Shareholders' Equity
Shareholders' equity, or capital, is evaluated in relation to total assets and the risk associated with those assets, and the desire to collectively maintain and enhance shareholders’ value, and satisfactorily address regulatory capital requirements. Accordingly, capital management practices have been, and will continue to be, of paramount importance to Mid Penn.
Shareholders’ equity increased by $12.9 million, or 2.0%, from $655.0 million as of December 31, 2024 to $667.9 million as of March 31, 2025, primarily due to earnings of $13.7 million.

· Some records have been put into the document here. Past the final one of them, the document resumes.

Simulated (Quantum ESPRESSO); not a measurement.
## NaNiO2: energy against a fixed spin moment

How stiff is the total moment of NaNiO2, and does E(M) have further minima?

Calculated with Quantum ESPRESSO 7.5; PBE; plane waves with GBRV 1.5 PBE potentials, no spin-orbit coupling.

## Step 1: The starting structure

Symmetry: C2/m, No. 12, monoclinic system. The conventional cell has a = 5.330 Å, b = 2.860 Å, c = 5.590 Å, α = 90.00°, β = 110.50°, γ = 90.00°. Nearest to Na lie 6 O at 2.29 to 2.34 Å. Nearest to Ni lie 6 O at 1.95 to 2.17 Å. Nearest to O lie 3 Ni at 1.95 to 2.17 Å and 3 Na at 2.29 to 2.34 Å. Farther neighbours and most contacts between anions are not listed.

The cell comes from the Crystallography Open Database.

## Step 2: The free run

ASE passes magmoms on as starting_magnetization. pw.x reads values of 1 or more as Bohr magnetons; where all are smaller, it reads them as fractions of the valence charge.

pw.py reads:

ITEM 3 – QUANTITATIVE AND QUALITATIVE DISCLOSURES ABOUT MARKET RISK
As a financial institution, Mid Penn’s primary source of market risk is interest rate risk. Interest rate risk is the exposure to fluctuations in Mid Penn’s future earnings, earnings at risk, resulting from changes in interest rates. This exposure or sensitivity is a function of the repricing characteristics of Mid Penn's portfolio of assets and liabilities. Each asset and liability reprices either at maturity or during the life of the instrument. Interest rate sensitivity is measured as the difference between the volume of assets and liabilities that are subject to repricing in a future period of time.
The principal purpose of asset-liability management is to maximize current and future net interest income within acceptable levels of interest rate risk while satisfying liquidity and capital requirements. Net interest income is increased by increasing the net interest margin and by volume growth. Thus, the goal of interest rate risk management is to maintain a balance between risk and reward such that net interest income is maximized while risk is maintained at an acceptable level.
Mid Penn utilizes an asset-liability management model to measure the impact of interest rate movements on its interest rate sensitivity position. Mid Penn’s management also reviews the traditional maturity gap analysis regularly. Mid Penn does not always attempt to achieve an exact match between interest sensitive assets and liabilities because it believes that an actively managed amount of interest rate risk is inherent and appropriate in the management of Mid Penn’s profitability.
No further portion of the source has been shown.